🌱 Seedling

When to Stop Measuring: Diminishing Returns of Data Collection

· 2 min read
After reducing a data collection footprint from 847 tracked events to 312, one product team found that analytical output quality increased by 25% (measured by stakeholder satisfaction scores) while storage and processing costs dropped by 38%. Collecting less data with more intention produced better outcomes than comprehensive data hoarding.

When does more data collection actually reduce analytical value?

More data collection reduces analytical value when the noise-to-signal ratio increases, when analysts spend more time navigating irrelevant data than analyzing relevant data, and when the cognitive cost of understanding a complex data model exceeds the benefit of any individual data point.

I worked with a team that tracked 847 distinct events in their product analytics. When I asked which events were used in regular analysis, the answer was 89. When I asked which events had been queried at all in the last 6 months, the answer was 198. The remaining 649 events were collected “just in case.” That “just in case” data was not free. It consumed storage, complicated the event schema, slowed query performance, and made the analytics environment harder to navigate.

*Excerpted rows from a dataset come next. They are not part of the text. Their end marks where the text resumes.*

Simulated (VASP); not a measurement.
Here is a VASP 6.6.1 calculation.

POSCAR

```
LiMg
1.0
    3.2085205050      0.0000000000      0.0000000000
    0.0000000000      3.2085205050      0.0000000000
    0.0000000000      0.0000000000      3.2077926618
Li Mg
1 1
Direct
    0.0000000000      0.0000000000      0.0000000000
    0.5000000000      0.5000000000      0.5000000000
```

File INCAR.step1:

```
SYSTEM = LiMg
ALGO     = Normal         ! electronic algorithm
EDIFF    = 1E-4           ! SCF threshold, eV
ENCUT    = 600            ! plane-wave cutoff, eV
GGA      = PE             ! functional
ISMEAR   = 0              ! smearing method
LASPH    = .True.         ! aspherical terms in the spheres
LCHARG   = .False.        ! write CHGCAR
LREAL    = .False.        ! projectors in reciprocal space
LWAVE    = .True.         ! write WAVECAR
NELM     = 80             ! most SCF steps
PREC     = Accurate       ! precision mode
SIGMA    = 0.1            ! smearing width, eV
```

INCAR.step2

The via negativa approach applies directly. Subtraction improves systems. The Stoic principle of focusing only on what is within your control and necessary for your purpose translates into data strategy as: collect what you need, discard what you do not, and resist the temptation to hoard against imagined future needs.

How do you decide what to stop measuring?

Apply three criteria: does anyone query this data regularly, does this data inform a specific decision, and would anyone notice if this data disappeared tomorrow. If the answer to all three is no, stop collecting it.

I ran this test on 649 events. For each, I checked query logs (has this been queried in 6 months?), decision maps (does this inform a documented decision?), and stakeholder interviews (does anyone rely on this?). The results: 535 events failed all three tests. I removed them over 4 weeks. Zero complaints. Zero missed analyses. According to data minimization principles, collecting only what is needed is not just ethically sound; it produces operationally better systems.

The impulse to measure everything comes from a reasonable fear: what if we need this data later and do not have it? But that fear has a cost. Every data point collected is a data point maintained, stored, secured, and navigated around. At some point, the cost of keeping data exceeds the potential value of having it. Finding that point, and having the discipline to stop before it, is the mark of a mature data organization. The question is not “can we measure this?” It is “should we?”